It has been just over two months since the White House outlined in a memo the steps federal agencies must take ahead of the December 31, 2022 deadline by which they need to have the ability to manage all of their permanent records digitally.

So far, 98% of federal agencies have estimated that they would be able to fully manage their permanent electronic records by the end of 2019, according to the federal New Network, in compliance with a deadline for the Trump Administration's reorganization plan announced in June 2018 that ultimately requires that the National Archives and Records Administration not accept any more physical permanent records from federal agencies starting in 2023.

Physical record storage comes at a cost to taxpayers

Federal agencies themselves will be responsible for meeting the requirements specified in the plan, one of which includes that by a 2019-year-end deadline they must have the ability to manage all of their electronic records solely on a digital basis "for eventual transfer and accessioning by NARA in an electronic format," according to the memo.

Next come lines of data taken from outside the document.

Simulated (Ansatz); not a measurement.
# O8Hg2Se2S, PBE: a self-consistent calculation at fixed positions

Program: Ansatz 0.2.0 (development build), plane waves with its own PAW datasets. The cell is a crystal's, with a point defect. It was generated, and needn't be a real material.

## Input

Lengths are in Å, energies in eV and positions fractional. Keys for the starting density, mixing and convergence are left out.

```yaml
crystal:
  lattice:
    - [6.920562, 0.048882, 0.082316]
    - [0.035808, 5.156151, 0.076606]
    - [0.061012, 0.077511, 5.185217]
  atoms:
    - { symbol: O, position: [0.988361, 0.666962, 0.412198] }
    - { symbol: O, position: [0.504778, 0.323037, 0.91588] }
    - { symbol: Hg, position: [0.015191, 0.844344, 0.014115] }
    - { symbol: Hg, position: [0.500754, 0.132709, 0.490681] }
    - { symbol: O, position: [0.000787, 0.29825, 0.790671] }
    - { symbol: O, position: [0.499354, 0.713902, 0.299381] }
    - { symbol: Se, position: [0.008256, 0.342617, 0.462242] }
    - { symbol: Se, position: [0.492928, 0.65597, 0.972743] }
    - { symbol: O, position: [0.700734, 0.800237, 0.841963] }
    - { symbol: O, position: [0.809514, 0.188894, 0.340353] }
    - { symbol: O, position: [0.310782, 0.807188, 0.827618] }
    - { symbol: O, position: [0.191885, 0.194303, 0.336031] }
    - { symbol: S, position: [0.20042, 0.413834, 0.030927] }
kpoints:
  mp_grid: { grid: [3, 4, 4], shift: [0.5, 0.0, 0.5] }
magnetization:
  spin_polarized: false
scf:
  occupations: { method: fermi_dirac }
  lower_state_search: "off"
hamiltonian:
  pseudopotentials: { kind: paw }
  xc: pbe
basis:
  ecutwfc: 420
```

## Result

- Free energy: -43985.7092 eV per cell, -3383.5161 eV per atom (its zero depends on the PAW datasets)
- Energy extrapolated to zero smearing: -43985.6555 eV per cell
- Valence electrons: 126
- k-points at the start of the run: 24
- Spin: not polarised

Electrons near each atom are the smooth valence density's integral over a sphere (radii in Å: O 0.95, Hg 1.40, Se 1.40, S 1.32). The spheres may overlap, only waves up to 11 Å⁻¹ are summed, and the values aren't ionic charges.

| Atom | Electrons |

In the memo, acting Office of Management and Budget Director Russ Vought and US Archivist David Ferriero argued that each year, "hundreds of millions of taxpayer dollars" and "thousands of hours" are spent on resources to store physical records.

According to a Federal Records Management Council white paper containing a cost benefit analysis regarding the digitization of records as opposed to their physical storage, the former was found to be more cost-efficient than the latter due to savings on real estate and improved information access, among other benefits.

In the event that physical records are damaged or lost, the cost to restore or recover them and associated "operational downtime can far exceed initial investments to safeguard records," compared to a "modern digitization strategy," according to the FRMC document.

cost to remediate exposed, lost or damaged records and/or recover from operational downtime can far exceed initial investments to safeguard records through a modern digitization strategy.

Federal agencies noting benefits of digitizing permanent records

At least two federal agencies – the Library of Congress and Department of Energy – have already noted the benefits that have come along with the full-digitization of their records so far.

The former has invested in a bevy of high-end document scanning technologies, including "ultrahigh-end, medium-format digital cameras" and even "floor-mounted" scanners that can quickly copy exceptionally large original documents. Some of the benefits of modern scanning technology noted by those at the Library include the ability to allow for clearer viewing of faded colors and texts on original documents, such as Thomas Jefferson's use of the word "subjects," and not "citizens" (as originally thought) in the Declaration of Independence, for example.

According to Thomas Rieger, manager of digitization services at the Library of Congress, using the highest-quality scanning equipment in turn translates to a relatively lower cost per image.

At the Department of Energy, electronic recordkeeping in recent years has made both employees' and internal customers' work much more efficient when it comes to the time and effort required to access documents, one DOE employee observed.